04 April 2016•Update: 11 April 2016
By Max Constant
BANGKOK
Thailand's junta chief has ordered a probe into the distribution of red plastic bowls bearing a New Years message from a controversial former premier after thousands were discovered in a house in the country's north.
The order comes almost one week after a woman was arrested and charged with sedition after she posted a picture of herself with one of the receptacles on Facebook, raising scorn from media and human rights groups.
On Monday, the Bangkok Post reported junta chief-cum-Prime Minister Gen. Prayuth Chan-ocha as giving the order after the seizure Saturday of around 9,000 of the bowls destined for supporters of junta nemesis Thaksin Shinawatra for the mid-April New Year.
“Why are red bowls given to people? Why not yellow ones or other colors?” asked Chan-ocha, after two people, including a former pro-Thaksin MP, were charged with sedition for possessing the bowls.
“Is the red one more practical than others of different colors? Why do people want to get free red bowls? Why don’t they buy one themselves?”

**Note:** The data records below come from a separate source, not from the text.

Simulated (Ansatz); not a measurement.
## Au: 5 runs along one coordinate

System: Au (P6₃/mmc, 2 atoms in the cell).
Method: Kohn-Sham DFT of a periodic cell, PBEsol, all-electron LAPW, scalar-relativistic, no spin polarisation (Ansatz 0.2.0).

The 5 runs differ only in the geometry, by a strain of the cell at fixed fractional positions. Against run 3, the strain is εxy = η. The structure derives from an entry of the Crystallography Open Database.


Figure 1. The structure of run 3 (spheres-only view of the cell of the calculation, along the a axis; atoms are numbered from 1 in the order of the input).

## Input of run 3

Red is the symbolic color of the "Red Shirts," -- the supporters of Thaksin and his sister Yingluck Shinawatra, a fellow former prime minister whose government was overthrown in a coup led by Chan-ocha on May 22, 2014.
Thaksin himself was overthrown in a Sept. 2006 coup, and then went into exile in 2008 to escape a conviction for abuse of power in relation to a land purchase by his then-wife.
Chan-ocha has claimed the distribution and use of the plastic bowls is “illegal”, because it would be equivalent to “supporting a wrongdoer”.
On March 29, Theerawan Charoensuk -- a resident of Chiang Mai province in northern Thailand, a Red Shirt bastion -- posted a picture of herself with the bowl.
It bore the words "I love the people you hate and hate the people you love. I love Poo," and was followed by Thaksin's signature.
Poo (crab in Thai) is the nickname of Thaksin's sister.
Charoensuk was arrested, charged with sedition and released on a $3,000 bail. She is to be tried by a military court and is liable to seven years jail if found guilty.
Four days later, a military raid was launched on the house of a pro-Thaksin MP in the same province.
Around 9,000 red plastic bowls, all bearing the words “Although the situation is hot, let our brothers and sisters be blessed with coolness through this bowl. Happy Songkran [the Thai New Year]” and signed by Thaksin, were seized.
The evidence is currently being stored in Suriyapong military camp in Nan province, also in the north.
The raids immediately drew scorn.
A cartoonist for Thai Rath -- the most popular Thai daily -- drew a soldier terrified by children throwing water at him with red plastic bowls, while in a Facebook post a political scientist questioned if the evidence would undergo “attitude adjustment sessions” -- coercive discussions recently announced by the ruling junta.
Thai editorials were also critical of the crackdown.
“Why be afraid of harmless red water bowls?” asked Veera Prateepchaikul in Monday’s Bangkok Post.
“Being criticized is part of politics, whether one is a civilian or in the guise of a military officer. If you cannot tolerate criticism, it is better not to be in politics in the first place."
Thaksin has also entered the fray.
“It is the custom for me to give away free water bowls to people to celebrate the Songkran festival,” he wrote Sunday on his Instagram account.
“It has been done for years without problems. It has not shaken the security of the country."